His hands were tied but his spirit was free. He became a part of history without even getting his feet wet. Mr Vincent Poon got up at 7am yesterday as usual, but could do nothing for his former student Joseph Schooling other than willing him on.
He put his classes on hold to watch, on TV, his former student win Singapore's first Olympic gold medal.
Mr Poon, who is Schooling's first swimming coach, told The Sunday Times: "My heart was beating faster and faster before the race. We (he and his wife) were clapping and cheering. It's so unbelievable.
"I thought to myself before the race: Bronze would be very good. But Joseph wanted gold and he was so confident he could do it."
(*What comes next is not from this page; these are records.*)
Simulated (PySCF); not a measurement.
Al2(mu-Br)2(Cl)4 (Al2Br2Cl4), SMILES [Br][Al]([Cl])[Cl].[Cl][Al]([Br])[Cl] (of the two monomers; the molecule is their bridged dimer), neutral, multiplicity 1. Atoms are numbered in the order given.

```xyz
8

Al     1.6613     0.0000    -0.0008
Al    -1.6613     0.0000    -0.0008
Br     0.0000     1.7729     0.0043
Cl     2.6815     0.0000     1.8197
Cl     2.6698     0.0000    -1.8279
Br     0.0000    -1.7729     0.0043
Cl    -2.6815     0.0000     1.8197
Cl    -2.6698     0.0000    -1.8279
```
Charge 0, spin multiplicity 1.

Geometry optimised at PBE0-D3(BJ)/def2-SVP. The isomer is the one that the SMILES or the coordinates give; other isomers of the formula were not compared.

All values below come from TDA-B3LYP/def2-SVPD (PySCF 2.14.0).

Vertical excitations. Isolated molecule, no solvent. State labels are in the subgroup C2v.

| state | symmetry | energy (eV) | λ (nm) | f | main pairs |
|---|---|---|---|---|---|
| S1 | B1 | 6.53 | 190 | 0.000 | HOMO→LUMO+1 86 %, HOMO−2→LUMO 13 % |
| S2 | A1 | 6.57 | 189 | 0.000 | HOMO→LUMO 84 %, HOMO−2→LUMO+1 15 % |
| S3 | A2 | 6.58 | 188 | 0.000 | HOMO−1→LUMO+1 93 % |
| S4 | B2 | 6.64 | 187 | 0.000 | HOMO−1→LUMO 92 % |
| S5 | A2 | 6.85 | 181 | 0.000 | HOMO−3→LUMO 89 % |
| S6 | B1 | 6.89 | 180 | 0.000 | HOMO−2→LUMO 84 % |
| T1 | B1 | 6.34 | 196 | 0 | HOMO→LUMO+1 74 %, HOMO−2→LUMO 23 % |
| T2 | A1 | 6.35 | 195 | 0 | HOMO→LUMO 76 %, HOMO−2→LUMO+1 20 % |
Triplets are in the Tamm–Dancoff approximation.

The 70-year-old first taught Schooling, then aged three, at Tanah Merah Country Club.
"He worked really hard and listened. There was a difference with Joseph and you could tell he would be a good swimmer," he said.
To Mr Poon, Schooling's quest to win was evident early. During the four years of tutelage, the coach would pit him against older and bigger boys.
Thus, yesterday morning must have brought a sense of deja vu for Schooling when he stood on the block next to Michael Phelps, 9cm taller and 10 years older.
"I remember a 50m butterfly race and this boy stood beside (Joseph) and he was so much taller and bigger," Mr Poon recalled.
"Joseph didn't want to swim. He didn't want to lose but I told him size didn't matter that much. He must have the right mindset and be fearless and try his best." Schooling won that race.
"Now he has that mindset. He's so confident of himself. The learning process he's gone through shows," the coach said.
Mr Colin Schooling, Joseph's father, agreed that Mr Poon showed his son the way. He said: "Vincent inculcated that hunger in him to win.
"Joseph is not only a swimmer but also he's a racer. There's a difference. There are thousands of swimmers in the world but only a few of them can be called racers."